The ISM report covers companies that employ roughly 90 percent of the work force.
A separate report from payroll processor ADP also pointed to slightly weaker hiring in March. ADP said private employers added 158,000 jobs in March, down from 237,000 the previous month. Construction firms didn't add any jobs after three months of solid gains.
Economists were not overly concerned with the weaker reports. Several noted that ADP's figures are less reliable than the government's more comprehensive jobs report, which comes out on Friday.
Still, most say the pace of hiring has almost certainly dropped off from the previous four months, when employers added an average of 200,000 net jobs a month. And a few reduced their forecasts for March job growth after seeing the two reports.
Jim O'Sullivan, chief U.S. economist at High Frequency Economics, now expects just 160,000 net jobs, instead of 215,000. Jennifer Lee, an economist at BMO Capital Markets, said her group has lowered its forecast to 155,000, down from 220,000.
Lee said businesses may have temporarily suspended hiring because they want to see the impact of $85 billion in government spending cuts, which began on March. 1.
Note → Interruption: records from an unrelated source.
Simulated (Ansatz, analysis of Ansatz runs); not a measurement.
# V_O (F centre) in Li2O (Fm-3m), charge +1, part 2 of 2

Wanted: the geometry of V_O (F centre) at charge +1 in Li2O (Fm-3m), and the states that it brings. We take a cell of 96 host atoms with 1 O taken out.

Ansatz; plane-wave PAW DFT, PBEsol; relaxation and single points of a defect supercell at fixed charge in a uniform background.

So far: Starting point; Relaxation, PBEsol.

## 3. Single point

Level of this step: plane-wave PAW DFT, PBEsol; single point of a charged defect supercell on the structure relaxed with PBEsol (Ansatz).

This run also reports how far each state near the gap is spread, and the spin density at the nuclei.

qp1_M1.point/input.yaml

"It appears that businesses aren't seeing the impact (of the spending cuts) just yet but are obviously concerned about the economy going forward... and are thus holding back on orders or hiring," Lee said in a note to clients.
Still, most economists say any slowdown is likely temporary. Most say growth accelerated in the January-March quarter to a 3 percent at an annual rate, buoyed by a resilient consumer and a steady rebound in housing.
And even if growth slows in the April-June period to roughly 2 percent, as some predict, that that would still leave the economy expanding at a solid pace in the first half of the year.
"For now, there is still a lot of good news on the economy," said Paul Edelstein, an economist at IHS Global Insight. "Home construction and demand are growing, and jobs are being added."